Canada’s trade deal with EU is hurting Maine lobster

Advocates hope Maine catch can be absorbed elsewhere

January 25, 2018

Lobster boats docked inside Eastport’s breakwater. Lobster boats throughout Maine now face a trade hurdle their Canadian counterparts do not.


Lobster boats docked inside Eastport’s breakwater. Lobstermen throughout Maine now face a trade hurdle their Canadian counterparts do not.

Posted January 25, 2018

Last modified January 25, 2018

Fears are mounting that the state’s lobster industry might become collateral damage in conflict sparked by the Trump administration’s distrust of free trade agreements.

In recent years, Maine lobster exporters have established new international markets, thanks in part to several free trade pacts between the U.S. and other nations. But now advocates fear Maine lobster has been put at a competitive disadvantage with Canadian lobster as free trade deal negotiations grind to a halt.

As the lobstering season kicks into gear in Canada’s Maritime provinces, Maine’s lobster industry must begin to contend with the first concrete results from this sharp shift in economic policy.

In late 2017, the first provisions of the Comprehensive European Trade Agreement (CETA) between Canada and the European Union (EU) took effect. One provision of the agreement removed an eight percent tariff on the EU’s importation of live Canadian lobster. The deal also will phase-out tariffs on processed Canadian lobster products bound for Europe.
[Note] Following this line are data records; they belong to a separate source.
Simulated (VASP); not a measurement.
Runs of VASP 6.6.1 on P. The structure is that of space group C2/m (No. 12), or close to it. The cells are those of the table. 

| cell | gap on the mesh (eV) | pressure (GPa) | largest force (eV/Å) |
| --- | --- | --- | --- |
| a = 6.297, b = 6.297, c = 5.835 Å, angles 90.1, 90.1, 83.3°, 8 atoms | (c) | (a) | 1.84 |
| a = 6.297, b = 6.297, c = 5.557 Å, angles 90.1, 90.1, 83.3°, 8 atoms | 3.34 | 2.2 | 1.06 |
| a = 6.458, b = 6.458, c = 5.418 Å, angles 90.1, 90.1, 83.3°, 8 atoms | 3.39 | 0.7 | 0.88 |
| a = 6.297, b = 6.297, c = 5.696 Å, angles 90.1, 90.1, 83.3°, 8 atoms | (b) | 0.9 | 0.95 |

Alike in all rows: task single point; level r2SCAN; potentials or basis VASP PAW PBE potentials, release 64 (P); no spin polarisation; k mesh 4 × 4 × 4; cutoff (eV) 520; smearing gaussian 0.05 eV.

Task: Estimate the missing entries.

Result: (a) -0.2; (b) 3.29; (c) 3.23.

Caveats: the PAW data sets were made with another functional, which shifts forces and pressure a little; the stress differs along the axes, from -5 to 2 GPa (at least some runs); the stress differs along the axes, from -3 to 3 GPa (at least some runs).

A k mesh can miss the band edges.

The U.S. has no such agreement in place with the EU, and the eight percent tariff remains in place for lobsters imported from Maine and other states to Europe.

“It’s clearly put the Maine lobster industry at a disadvantage compared to Canada,” said Patrice McCarron, executive director of the Maine Lobstermen’s Association.

Maine sells anywhere between 12 percent and 20 percent of its lobster to the EU, according to various estimates. Already, there are anecdotal accounts of Maine lobster exporters feeling pressure from EU customers to lower prices because of the trade agreement.

Canadian exporters also are already reporting a benefit from CETA, according to Geoff Irvine, executive director of the Lobster Council of Canada.

“I have not seen any data yet, but anecdotally I have heard that our exporters are once again able to compete in southern Europe in the live segment which has typically been served by U.S. lobster suppliers,” Irvine wrote via email.

While the most immediate impact may be felt by a small subsection of lobster exporters, McCarron says CETA has the potential to affect the whole industry even before it’s phased in completely.

“It could affect all of us because those lobsters (that had been shipped to the EU) need to find a place to go,” she said.

The lobster industries of Maine and the Martimes are closely intertwined; their lobstering seasons are largely complementary, and processors and exporters in the North Atlantic region buy lobster from both sides of the border. That doesn’t mean, however, there aren’t times when economic policies or market factors have created winners and losers.

From 2012 to 2017, for example, South Korea imported U.S. lobster tariff-free while imposing a tariff on imported Canadian lobster. Last year, Canada completed a trade deal that leveled the playing field.

Many lobster processors have investments or are considering investments on both sides of the border. Annie Tselikis, executive director of the Maine Lobster Dealers’ Association, fears an uneven playing field in the EU market will cause investment to go to Canadian processing at the expense of U.S. processing.

“A lot of lobster (businesses) here are going to make additional investments in Canada,” Tselikis said.  “That’s 100 percent going to happen. It is already happening.”

In recent years, there had been a growing sense of public distrust against free trade deals, and the Pew Research Center found that just 45 percent of those polled had a positive opinion toward such deals by the end of the 2016 election. During the 2016 campaign, then-candidate Donald Trump said he wished to renegotiate those deals to force concessions favorable to the U.S.

Lobster industry stakeholders fear this trade imbalance may be hard to correct now that it has occurred. The U.S had been in talks with the EU on a trade deal similar to the one the EU struck with Canada, but that deal has effectively been put on ice by the Trump administration, which has also signaled it may pull out of the existing South Korea trade deal.

Even if there were political will to restart negotiations, Tselikis said she heard from U.S. trade officials that EU trade officials will be too busy negotiating Brexit in the coming months.  

It’s too early to tell what ultimately will happen as a result of CETA, and industry stakeholders still strike notes of cautious optimism. Tselikis said Maine’s congressional delegation and Gov. Paul LePage are engaged and working to find solutions. Irvine of the Lobster Council of Canada hopes the trade deal will bring a rising tide to lift all boats.

Matt Jacobson, executive director of the Maine Lobster Marketing Collaborative, points out that since there is only so much lobster landed each year, U.S. buyers may be able to sell lobster to customers missing out on Canadian lobster because of CETA. Jacobson also noted that there has been much effort invested in recent years towards strengthening the domestic market for Maine lobster, and that effort may pay off at times when U.S. lobster is shut out of a foreign market.

“We’ll always be able to ship to the U.S.,” he said.